Estimated10 minsto complete
%
Progress
Practice Zero Product Principle
Progress
Estimated10 minsto complete
%
Zero Product Principle

### Zero Product Principle

The most useful thing about factoring is that we can use it to help solve polynomial equations.

#### Solving for X

Consider an equation like \begin{align*}2x^2 + 5x - 42 = 0\end{align*}. How do you solve for \begin{align*}x\end{align*}?

There’s no good way to isolate \begin{align*}x\end{align*} in this equation, so we can’t solve it using any of the techniques we’ve already learned. But the left-hand side of the equation can be factored, making the equation \begin{align*}(x + 6)(2x - 7)=0\end{align*}.

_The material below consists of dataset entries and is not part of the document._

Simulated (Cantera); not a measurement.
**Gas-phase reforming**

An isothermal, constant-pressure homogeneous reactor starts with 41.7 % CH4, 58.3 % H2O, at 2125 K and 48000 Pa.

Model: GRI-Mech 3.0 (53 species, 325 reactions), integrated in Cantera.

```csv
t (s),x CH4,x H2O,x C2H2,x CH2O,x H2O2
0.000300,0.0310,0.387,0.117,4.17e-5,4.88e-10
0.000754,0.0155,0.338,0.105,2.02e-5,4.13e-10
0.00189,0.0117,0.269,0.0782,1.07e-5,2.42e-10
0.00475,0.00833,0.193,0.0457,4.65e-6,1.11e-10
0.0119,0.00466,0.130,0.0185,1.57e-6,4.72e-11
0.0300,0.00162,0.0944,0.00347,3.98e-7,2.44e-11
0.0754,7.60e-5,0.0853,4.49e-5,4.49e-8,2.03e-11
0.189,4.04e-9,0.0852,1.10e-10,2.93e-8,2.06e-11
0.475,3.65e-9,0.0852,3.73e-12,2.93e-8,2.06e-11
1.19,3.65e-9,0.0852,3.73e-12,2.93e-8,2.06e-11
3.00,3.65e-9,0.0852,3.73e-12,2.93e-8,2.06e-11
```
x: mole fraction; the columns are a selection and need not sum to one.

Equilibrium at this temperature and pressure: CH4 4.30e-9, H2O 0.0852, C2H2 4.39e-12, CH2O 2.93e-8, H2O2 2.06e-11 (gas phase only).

How is this helpful? The answer lies in a useful property of multiplication: if two numbers multiply to zero, then at least one of those numbers must be zero. This is called the Zero-Product Property.

What does this mean for our polynomial equation? Since the product equals 0, then at least one of the factors on the left-hand side must equal zero. So we can find the two solutions by setting each factor equal to zero and solving each equation separately.

Setting the factors equal to zero gives us:

\begin{align*}(x + 6) = 0 && \text{OR} && (2x - 7) = 0\end{align*}

Solving both of those equations gives us:

\begin{align*}& x + 6 = 0 && && 2x - 7 =0\\ & \underline{\underline{x = -6}} && \text{OR} && 2x = 7\\ & && && \underline{\underline{x = \frac{7}{2}}}\end{align*}

Notice that the solution is \begin{align*}x = -6\end{align*} OR \begin{align*}x = \frac{7}{2}\end{align*}. The OR means that either of these values of \begin{align*}x\end{align*} would make the product of the two factors equal to zero. Let’s plug the solutions back into the equation and check that this is correct.

\begin{align*}& Check: x = - 6; && Check: x = \frac{7}{2}\\ & (x + 6)(2x - 7)= && (x + 6)(2x - 7)=\\ & (-6 +6)(2(-6) -7)= && \left ( \frac{7}{2} + 6 \right ) \left (2 \cdot \frac{7}{2} - 7 \right ) =\\ & (0)(-19) = 0 && \left (\frac{19}{2} \right ) (7 - 7) = \\ & && \left (\frac{19}{2} \right ) (0) = 0\end{align*}

Both solutions check out.

Factoring a polynomial is very useful because the Zero-Product Property allows us to break up the problem into simpler separate steps. When we can’t factor a polynomial, the problem becomes harder and we must use other methods that you will learn later.

As a last note in this section, keep in mind that the Zero-Product Property only works when a product equals zero. For example, if you multiplied two numbers and the answer was nine, that wouldn’t mean that one or both of the numbers must be nine. In order to use the property, the factored polynomial must be equal to zero.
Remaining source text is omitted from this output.